I am very happy to announce the general availability of our flagship product, the Cask Data Application Platform (CDAP), version 3.4. This release introduces a fresh new look for Cask Hydrator, and improvements to it that extend beyond data ingestion use cases, such as building aggregations and performing data science on the ingested data. The release adds Cask Tracker, a new CDAP extension that automatically captures rich metadata and provides users with visibility into how data flows into, out of, and within a Data Lake. This release also adds significant improvements to support Spark and Spark Streaming in CDAP, with simple and easy to use APIs as well as a new runtime that provides access to core CDAP features like Datasets and Transactions in Spark programs. We have also made number of platform improvements to metrics, logging and workflow infrastructure to provide improved usability to CDAP users.

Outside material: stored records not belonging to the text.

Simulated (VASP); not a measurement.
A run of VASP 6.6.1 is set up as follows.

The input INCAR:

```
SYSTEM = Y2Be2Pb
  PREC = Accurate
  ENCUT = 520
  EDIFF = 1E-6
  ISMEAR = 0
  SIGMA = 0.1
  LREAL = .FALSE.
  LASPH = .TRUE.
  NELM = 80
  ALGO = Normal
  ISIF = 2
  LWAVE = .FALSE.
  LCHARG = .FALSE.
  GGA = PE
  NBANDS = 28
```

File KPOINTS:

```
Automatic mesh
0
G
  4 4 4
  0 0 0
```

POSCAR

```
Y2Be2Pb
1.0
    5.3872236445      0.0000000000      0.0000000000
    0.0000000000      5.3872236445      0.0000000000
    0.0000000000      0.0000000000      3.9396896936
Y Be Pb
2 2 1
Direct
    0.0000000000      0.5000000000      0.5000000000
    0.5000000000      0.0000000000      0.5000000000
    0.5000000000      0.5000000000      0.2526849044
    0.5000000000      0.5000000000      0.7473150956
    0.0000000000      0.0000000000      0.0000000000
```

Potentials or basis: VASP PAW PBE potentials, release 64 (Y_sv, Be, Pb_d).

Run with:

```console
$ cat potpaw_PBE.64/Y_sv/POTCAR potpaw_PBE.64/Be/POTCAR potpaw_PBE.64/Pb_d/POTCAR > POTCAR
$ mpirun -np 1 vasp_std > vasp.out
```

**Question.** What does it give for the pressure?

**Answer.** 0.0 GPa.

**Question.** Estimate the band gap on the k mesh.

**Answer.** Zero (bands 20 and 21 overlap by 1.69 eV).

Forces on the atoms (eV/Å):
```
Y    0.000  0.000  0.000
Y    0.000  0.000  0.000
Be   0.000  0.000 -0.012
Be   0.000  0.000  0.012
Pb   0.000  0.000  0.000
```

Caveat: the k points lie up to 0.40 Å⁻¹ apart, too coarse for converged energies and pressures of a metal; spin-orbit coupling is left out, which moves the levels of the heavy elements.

Cask Hydrator is a CDAP extension that was first introduced a few months ago to address the common problem of continuous data ingestion for batch and streaming use-cases. With the earlier release we learned that our customers often need to solve bigger problems that extend Hydrator’s capabilities beyond data ingestion use cases. With CDAP v3.4, Hydrator provides the following new capabilities:
- Perform aggregation to collect insights at a feed level; examples include performing groupBy operations, computing Distincts, Deduping of data and the likes
- Including data science operations as a part of data pipeline to build machine learning models and the ability to score the model
- Provide post-action hooks to run after the pipeline is run, allowing users to send an email, perform a Database operation or call an HTTP endpoint at the end of the pipeline run
- Ability to run the data pipeline in Spark or MapReduce.
All of the above features are implemented as plugins – a powerful Hydrator feature that allows users to extend the capability of Hydrator for implementing their own aggregation, model, compute and post-run actions.
We have also refreshed the Hydrator UI in v3.4 to provide a cleaner, sleek interface and added capabilities to upload user plugin artifacts. We have included many usability enhancements to improve the user-experience of creating data pipelines using Hydrator.
While Hydrator enables organizations to build frictionless, easy to use data pipelines, it is equally important to provide users with visibility into the data flowing into and out of Data Lakes created with Hydrator. Cask Tracker enables data discovery and provenance, and allows users to automatically perform an audit trail of any data flowing through Hydrator, so that they can answer questions such as:
- What datasets are available in the system that match a specific criteria?
- How is this data being generated?
- Which programs are accessing my data?
Tracker has been built as a CDAP extension with the backend app that provides the necessary indexing, computes the audit trail and surfaces other relevant information like schema and system/user properties. Tracker offers a clean UI that presents data engineers and data scientists pertinent information about the data regarding provenance, audit and metadata. It also offers integration with Cloudera Navigator out-of-box.
Enhanced Spark support
In this release, we have provided a number of enhancements to support running Spark for both streaming and non-streaming use-cases. We have integrated Spark with Core CDAP components such as datasets and transactions, which allows users to read/write data transactionally. This feature provides platform support for developing Spark streaming applications with exactly-once processing guarantees. We have enhanced the support for Spark programs by integrating them with metrics and logging subsystems, and by making it easy for application developers to operate applications involving Spark programs. We have also added support for forking and running multiple spark programs in parallel with CDAP workflows.
Additional platform improvements
We have made a number of other platform improvements to the metrics and the logging systems, with the goal of providing reliable system and application metrics and logs to our users. We enhanced workflow capabilities by adding lifecycle methods that help users perform pre and post workflow actions. Furthermore,we increased the user’s visibility to workflow operations by providing per workflow node status. Last but not least, ODBC drivers are included with CDAP v3.4, that allows accessing CDAP datasets from Windows applications.